#Global State in Haskell with IORef

AKA “The IORef trick”.

In Haskell, functions are pure and there’s no global state. But sometimes global state is convenient! If you want to add some extra bit of configuration that you would need to thread through some large portion of code in a fairly mechanical fashion (for example, “are we running in verbose mode” or “is this a dry run”) and your program is written in IO or some other context that’s not very amenable to being extended with additional data, or if you’re prototyping a solution before implementing it “the right way”, then a little bit of mutable global state can be a very useful thing indeed. To be clear, I’m not saying you should add global state to your programs. In fact, I will caution you against it: this is the sort of thing that gets your PRs rejected.

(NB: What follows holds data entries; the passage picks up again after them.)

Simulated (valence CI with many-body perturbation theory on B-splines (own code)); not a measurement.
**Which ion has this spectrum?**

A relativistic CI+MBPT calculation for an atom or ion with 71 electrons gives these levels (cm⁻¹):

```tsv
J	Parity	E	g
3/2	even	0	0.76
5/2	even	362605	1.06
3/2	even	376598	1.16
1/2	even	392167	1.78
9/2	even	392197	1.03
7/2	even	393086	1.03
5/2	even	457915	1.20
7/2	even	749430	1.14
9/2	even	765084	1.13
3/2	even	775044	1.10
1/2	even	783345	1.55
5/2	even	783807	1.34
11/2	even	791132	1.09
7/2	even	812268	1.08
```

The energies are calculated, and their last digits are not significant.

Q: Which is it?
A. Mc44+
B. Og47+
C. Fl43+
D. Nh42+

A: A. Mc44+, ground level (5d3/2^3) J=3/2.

This technique, which I will call “the IORef trick”, allows us to implement a global variable that can be read or written in any IO action. I believe the IORef trick is fairly well-known, but not talked about much — I couldn’t find it documented anywhere when I needed it (and of course I didn’t really need it). I suspect that this is because your coworkers are worried you will start littering global mutable state everywhere you go, if only you knew how, and they would rather you do things “the right way” and. Admittedly, they’re probably correct, so be responsible with this technique!

#The IORef trick

Here’s how the trick works:

module MyParameter (getMyParameter, setMyParameter) where

import Data.IORef (IORef, atomicModifyIORef', newIORef)
import System.IO.Unsafe (unsafePerformIO)

{-# NOINLINE myParameterRef #-}
myParameterRef :: IORef Int
myParameterRef = unsafePerformIO (newIORef 0)

setMyParameter :: Int -> IO ()
setMyParameter newValue =
  atomicModifyIORef' myParameterRef (\_ -> (newValue, ()))

getMyParameter :: IO Int
getMyParameter =
  atomicModifyIORef' myParameterRef (\value -> (value, value))

First, we create a new IORef called myParameterRef to store our global variable and initialize it with its default value. This is where the naughtiness lives: we have to use unsafePerformIO to create the IORef. It’s very important to mark this value as NOINLINE or GHC may end up running newIORef multiple times, causing you an enormous headache. If your global variable has no sensible default value, you may want to adapt this code to work with an MVar instead.

Next, we write a setter for our variable using atomicModifyIORef'. Evaluating atomicModifyIORef' ref (\old -> (new, result)) will set ref to new and return result. Note that the supplied lambda has access to the previous value as well. (This is explained in the documentation for atomicModifyIORef, but only in the seventh paragraph, so I thought it might be worth calling attention to.)

We could simplify setMyParameter by writing it in terms of atomicWriteIORef, but there’s no corresponding atomicReadIORef function so we’ll need to import atomicModifyIORef' to write the getter.

Finally, we write a getter in terms of atomicModifyIORef', which re-stores the old value in the IORef again and then returns it.

#Strictness

The single quote at the end of atomicModifyIORef' means (in this context) that it’s the strict version of atomicModifyIORef. (You may hear this symbol referred to as a tick mark or a prime.) Strictness here means that running setMyParameter newValue will evaluate newValue to weak head normal form. One alternative is to leave the value unevaluated, which may cause lazy IO problems, memory leaks, or thunk buildup. Another alternative is to use deepseq to fully force the value. I think that atomicModifyIORef' is a good default but the correct choice will depend on the semantics of your particular application.

#Thread safety

The “atomic” in atomicModifyIORef' means that a memory fence is added when executing this function, which will make calls to the getter and setter return consistent values even with instruction reordering on multiple threads at the cost of some performance. If you don’t require thread safety, you can rewrite the getter and setter in terms of readIORef and writeIORef.